Our first full day in Hanoi was fun and interesting enough to make me forgive (if not forget) the bone-chilling cold.

The big event of the day was a visit to Duong Lam village, the first Vietnamese village to be declared a national relic, with a stop for lunch in town.
Driving outside Hanoi, we passed pagodas and rice fields and stopped to meet a local mung bean farmer.



Upon leaving the farmer’s house, we saw our van had a flat tire. While our driver set about fixing it (borrowing a scooter to drive somewhere else to borrow a jack), our guide took us for a stroll through the neighborhood.
To his and our surprise, a local invited us into his courtyard. His neighbor came over to see what was going on, and before you knew it, we were all having tea in his house.

The neighbor, an older woman, took a liking to Peggie, one of our fellow travelers, and invited us into her house. She explained, through our guide, that she lived alone, but her children would come to visit.
After that stop, we continued down the street, where yet another resident invited us in. We demurred, hoping our van was ready, but as we walked back, the neighbors came out to watch and wave. Our guide tried to explain we were Americans, but not having knowledge of American, they just called us the “French” people. They couldn’t have been nicer.

Back at the van and still waiting for the repair, a husband and wife team who also raised mung beans invited us to look at their operation. The husband even showed us the wad of cash he was carrying- I think he was proud of their success.

Once on the road again, we strolled the village and met the all-female owners of a 400-year-old home. They were all widows, and the proprietor also worked in helping women who were victims of abuse. (She took a liking to Jim and snuggled up to him for our group photo.)

Once again, we had to work for our meal, rolling the spring rolls we had as part of lunch. This is the most cooking I’ve ever done! Luckily I only had to do the rolling, not the actual cooking.

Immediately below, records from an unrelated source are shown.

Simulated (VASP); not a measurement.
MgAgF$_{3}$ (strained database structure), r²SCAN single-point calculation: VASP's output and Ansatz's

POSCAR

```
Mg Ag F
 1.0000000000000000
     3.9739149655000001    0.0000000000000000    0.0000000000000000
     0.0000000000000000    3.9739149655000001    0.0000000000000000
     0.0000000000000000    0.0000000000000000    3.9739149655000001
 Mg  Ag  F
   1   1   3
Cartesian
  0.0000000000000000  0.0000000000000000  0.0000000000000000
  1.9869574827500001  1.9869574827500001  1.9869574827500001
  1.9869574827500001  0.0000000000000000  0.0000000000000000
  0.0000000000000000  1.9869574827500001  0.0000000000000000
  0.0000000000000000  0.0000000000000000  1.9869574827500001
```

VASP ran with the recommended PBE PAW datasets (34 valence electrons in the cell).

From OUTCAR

I have to admit, the visit to the village wasn’t as rewarding as that unplanned stop that resulted in a surprise connection with the lovely locals.
That was the official end of that day’s tour, but given the cold, one of our fellow travelers (who is from Alaska) wanted to shop for a warm coat, and we tagged along since Jim wanted something warmer also.

That ended up in about three hours roaming the streets of the Old Quarter. It’s jam packed with vendors, scooters and people and was a ton of fun. I’m a little sorry I already bought a $12 jacket because we ended up in a store selling cheap North Face items. Jim got a fleece and I got a backpack. The guy from Alaska got a huge parka. Guess a good jacket is always useful there.

We ended the night with dinner at a rooftop restaurant and a bus ride back to the hotel. Our guide Thai was kind enough to hang with us the whole night. Undoubtedly, we would have more adventures to recount if we were on our own, most likely involving getting lost! This way we had a local steering us.
can’t beat a parade of water buffalo
the folks you met are all smiling – nice to see
Pat you could have bought a north face fleece!!